Like Bergman and several other directors, Rohmer drew from something of a company of actors. In Rohmer's case, most were non-professional, and he elicited very naturalistic performances from them. He used many of the same people over the course of decades, so that a young woman's teenaged friend in one film might later pop up later in middle age as the center of another film. It's a neat dynamic. Natural light master Néstor Almendros was the cinematographer for several of his films, and they were a good fit.

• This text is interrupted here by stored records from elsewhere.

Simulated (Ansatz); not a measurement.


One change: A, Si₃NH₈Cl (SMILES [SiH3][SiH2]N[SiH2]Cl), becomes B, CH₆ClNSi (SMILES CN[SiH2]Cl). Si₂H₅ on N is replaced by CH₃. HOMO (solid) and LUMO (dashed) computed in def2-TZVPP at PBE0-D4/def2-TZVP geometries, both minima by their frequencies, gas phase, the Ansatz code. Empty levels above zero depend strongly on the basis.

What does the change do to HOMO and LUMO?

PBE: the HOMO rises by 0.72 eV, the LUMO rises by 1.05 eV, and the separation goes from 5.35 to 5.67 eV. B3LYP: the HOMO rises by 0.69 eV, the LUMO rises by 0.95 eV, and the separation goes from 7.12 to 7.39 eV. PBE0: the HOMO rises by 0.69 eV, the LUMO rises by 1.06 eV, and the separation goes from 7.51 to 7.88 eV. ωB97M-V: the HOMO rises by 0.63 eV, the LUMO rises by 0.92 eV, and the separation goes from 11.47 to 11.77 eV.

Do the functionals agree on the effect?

Many of Rohmer's films belonged to one of three loose series: the Six Moral Tales, the Comedies and Proverbs (another six films), and the Tales of the Four Seasons. One summer, the National Gallery in DC ran all of them (apart from one yet to be filmed), and I was lucky enough to catch most of them. The audiences really enjoyed the films. Rohmer's works often have funny moments, but I think the real delight comes from how he views human foibles and frailties with such forgiveness and affection. The diplomat's quest to touch Claire's knee in Claire's Knee could easily be creepy in another film, but instead he comes off as mostly harmless and deluding himself above all, and his first ploy is suspenseful and hilarious. The female lead in The Winter's Tale is on the one hand blithely careless about her own life and those of the lovers she juggles, but there's also little artifice or malice there. We're waiting to see how her life will turn out as much as she is, and as surprised and delighted by the twists that occur. The Green Ray (normally known as Summer over here) climaxes with a sunset and a natural phenomenon that drew appreciative gasps from the crowd. I need to see it again, but it may be one of the most Zen endings in cinema. Rohmer films don't always end neatly, but in most, we're left with the sense that we peeked in on these characters' lives briefly and that life goes on. At least for fans, the feeling leaving the theater is one of warmth and thoughtfulness, not dissatisfaction.
If anything, Rohmer's artistry is more impressive because it's generally so unobtrusive. In Chloe in the Afternoon, he moves the pieces into place early to set up a key moment late in the film. Better than virtually anyone, he manages to make a simple object and everyday action suddenly takes on great significance. We experience an epiphany simultaneous with the main character. (This moment also drew audible gasps from the crowd when I saw it.) I was going to explain this further - and consider this an art house flick poetic moment spoiler alert - but then I discovered A.O. Scott's 2001 portrait of Rohmer (linked earlier), which does it beautifully near the end:
From ''La Collectioneuse'' (1967), in which he was able to move from black-and-white to color, to ''Autumn Tale'' in 1998, Mr. Rohmer's films have refused to date. Yes, the haircuts and fashions alter somewhat, and the technological environment changes perceptibly, but the basic shape of civilization -- in particular its sexual mores and idioms of feeling -- seems remarkably constant, and seems, moreover, to be observed with almost documentary naturalism. Mr. Rohmer's casting of nonprofessional actors and his disdain for showy camera techniques and background music disguise the crystalline artifice of his plots, which becomes apparent only in retrospect.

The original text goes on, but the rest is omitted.